Today I removed the unburnt wood from last night and removed fire brick looking for answers. The damper is under the stove near the front. I used a shop vac to remove the remnants from last night, then poked around with a solid wire trying to find exactly where the air is supposed to come into the firebox, never actually finding any openings. Going further, I connected the shop vac to blow into the damper and felt nothing coming into the stove with the damper full open. A sheet a paper held inside didn't even flutter. So I then started a small fire again, got it burning well with the door open, closed the door to watch it slowly starve for oxygen. Trying the shop vac idea again, I could only get a tiny flicker to show up.

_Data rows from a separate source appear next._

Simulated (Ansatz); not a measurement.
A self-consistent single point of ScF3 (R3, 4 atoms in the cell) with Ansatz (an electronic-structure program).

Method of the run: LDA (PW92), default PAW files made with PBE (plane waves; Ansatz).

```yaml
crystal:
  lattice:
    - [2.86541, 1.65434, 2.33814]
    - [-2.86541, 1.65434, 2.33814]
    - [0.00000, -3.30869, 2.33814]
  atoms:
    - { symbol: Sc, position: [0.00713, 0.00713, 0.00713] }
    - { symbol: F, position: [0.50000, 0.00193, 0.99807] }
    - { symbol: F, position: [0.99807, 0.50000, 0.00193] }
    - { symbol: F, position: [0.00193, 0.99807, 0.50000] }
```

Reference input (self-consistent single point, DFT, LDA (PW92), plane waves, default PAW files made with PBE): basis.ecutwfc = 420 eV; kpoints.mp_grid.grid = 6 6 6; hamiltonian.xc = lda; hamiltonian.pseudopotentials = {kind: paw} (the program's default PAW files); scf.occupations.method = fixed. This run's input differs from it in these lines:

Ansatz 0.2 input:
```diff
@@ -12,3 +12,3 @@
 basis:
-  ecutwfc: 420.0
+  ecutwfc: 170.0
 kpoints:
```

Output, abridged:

Did I get a defective stove, did someone at the factory weld the air chamber incorrectly? Other ideas?
 
I'm not familiar with those stoves, but my guess is that it's not a malfunctioning stove. When I replaced the old coal stove--today actually--with my new to me Regency 2400, I noticed I wasn't getting the same draft I had before. I think a couple of things are at play. I've heard that new fire bricks retain moisture. After a few fires they should dry out and you'll get a better draft. My other thought is that your new stove is much more efficient and air tight. I bet you have to get the chimney/stove pipe pretty hot before it will draw well. Break in your stove they way the manufacturer recommends, then try to build a nice big fire. Get the pipe nice and hot and get a nice bed of coals going. Then, I bet you can turn it down and feel the heat.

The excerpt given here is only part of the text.